It feels like deja vu to 80-year-old Mary Cone. The Cudahy homeowner moved from Huntington Park in 1978 when Los Angeles Unified School District officials purchased her home to expand Gage Junior High School. Now, she may be forced to move again to make way for another school project.
"I was displaced before," said Cone, who lives on Live Oak Street. "I can't move again. Where would I go this time?"
Cone is one of more than two dozen Bell and Cudahy homeowners--many of them retired--who hope to stop a $25-million plan by school and city officials to tear down 263 houses, apartments and businesses to build an elementary school.
The proposed 1,000-student campus, one of four schools proposed to accommodate the area's growing number of children, would be built on a 13-acre site--half in Bell and half in Cudahy--near Florence and Wilcox avenues.
'Growth Is Astounding'
"We are busing kids out of their neighborhoods," complained Los Angeles school board member Leticia Quezada, who supports the construction project. "And it's not going to get better. The growth in the area is astounding."
Nevertheless, with two April public hearings scheduled, a group of angry homeowners is mobilizing for what they expect to be a long, hard battle to save their homes.
The dispute is only the latest example of what is becoming a common problem in the crowded Southeast/Long Beach region, where officials are struggling to balance housing and commercial growth against the need to build more schools.
In the Long Beach Unified School District, for instance, a group of homeowners and tenants have filed suit to oppose an expansion of Wilson High School. The expansion, approved by the school board earlier this month, would uproot a four-acre section of housing in the Belmont Heights area.
And in Lynwood, the school district has met stiff opposition from business owners who oppose plans to condemn a 12-acre commercial site on Imperial Highway to make room for construction of a high school.
The Bell-Cudahy group, called Save Walnut, is named after Walnut Street, a cul-de-sac that would be consumed by the school site. The street, dubbed Weed Alley, has long been a problem area for police and city officials who complain that drug users and pushers congregate around a handful of run-down apartment complexes there.
"We going to fight this all the way if we have to," said Bell resident Nancy Glenn, who owns a small, two-bedroom home on Florence Avenue.
"You are taking the homes away from elderly and low-income people," Glenn continued. "They can't afford to move. It's really stressful for a lot of them to think about being uprooted."

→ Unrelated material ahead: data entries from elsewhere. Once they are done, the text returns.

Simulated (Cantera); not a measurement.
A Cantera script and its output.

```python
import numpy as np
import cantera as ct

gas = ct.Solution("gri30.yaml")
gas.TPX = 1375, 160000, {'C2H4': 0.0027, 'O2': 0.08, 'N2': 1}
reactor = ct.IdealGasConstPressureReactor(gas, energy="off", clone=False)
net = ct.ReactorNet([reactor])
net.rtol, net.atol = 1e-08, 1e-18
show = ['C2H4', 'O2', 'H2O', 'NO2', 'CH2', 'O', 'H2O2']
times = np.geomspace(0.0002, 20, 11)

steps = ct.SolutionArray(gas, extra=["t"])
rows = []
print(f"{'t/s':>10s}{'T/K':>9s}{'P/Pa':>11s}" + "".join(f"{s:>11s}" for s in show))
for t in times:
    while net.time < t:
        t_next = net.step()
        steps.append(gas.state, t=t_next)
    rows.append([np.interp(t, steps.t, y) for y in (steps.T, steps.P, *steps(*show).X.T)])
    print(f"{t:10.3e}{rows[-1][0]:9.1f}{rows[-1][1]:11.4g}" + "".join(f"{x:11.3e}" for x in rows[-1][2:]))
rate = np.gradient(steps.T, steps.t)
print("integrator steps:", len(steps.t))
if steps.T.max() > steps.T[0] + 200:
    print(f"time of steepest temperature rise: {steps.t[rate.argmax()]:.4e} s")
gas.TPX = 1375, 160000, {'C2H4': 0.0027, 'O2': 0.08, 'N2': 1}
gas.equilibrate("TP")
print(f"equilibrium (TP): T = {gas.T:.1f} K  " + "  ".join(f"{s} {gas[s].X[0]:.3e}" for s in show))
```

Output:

The proposed school site is bounded by Florence Avenue, Wilcox Avenue, an extension of Crafton Avenue and Live Oak Street.
The plan also would eliminate a handful of Florence Avenue businesses, including two motels. The site would exclude, however, a 7-Eleven convenience store and a small garage-door-opener repair shop at the corner of Florence and Wilcox. Store owner Mark Phatipat has joined Save Walnut, saying that he could lose 30% of his business if customers living in the neighborhood are forced to move away.
The new school would be named the Walnut Street Elementary School.
Since early this month, Save Walnut members have gathered more than 300 signatures and presented them to the school board.
They also have distributed flyers to encourage tenants and other homeowners to attend a Bell-sponsored forum on April 10 and an school district-sponsored public hearing on April 18. Both meetings are scheduled to begin at 7:30 p.m. at the Bell Community Center.
Group leaders fear that the school board will ultimately seize the site under eminent domain law, which gives public agencies the authority to condemn private property and purchase it at a fair price if it is necessary to serve the public good.
"That gives us no choice," resident Maggie Dootson said. "My civil rights are being taken away from me."
But school and city officials argue that the school is urgently needed.
"You have to put the school somewhere," said Councilman George Cole, who added that he is nevertheless sympathetic to the homeowners.
"It's obvious we have to have more schoolroom space," Cole said. "It's going to have to take somebody's property somewhere. The question is how do we do it so it causes the least amount of disruption."
Board member Quezada, whose district includes Bell and Cudahy, agreed: "It is critical that we all work together." She added that "everyone will have their say" during the public hearings.
School district officials have been searching for a suitable elementary school site in Bell since 1986. The new school would replace Elizabeth Street Elementary School in Cudahy, which officials plan to convert to a junior high.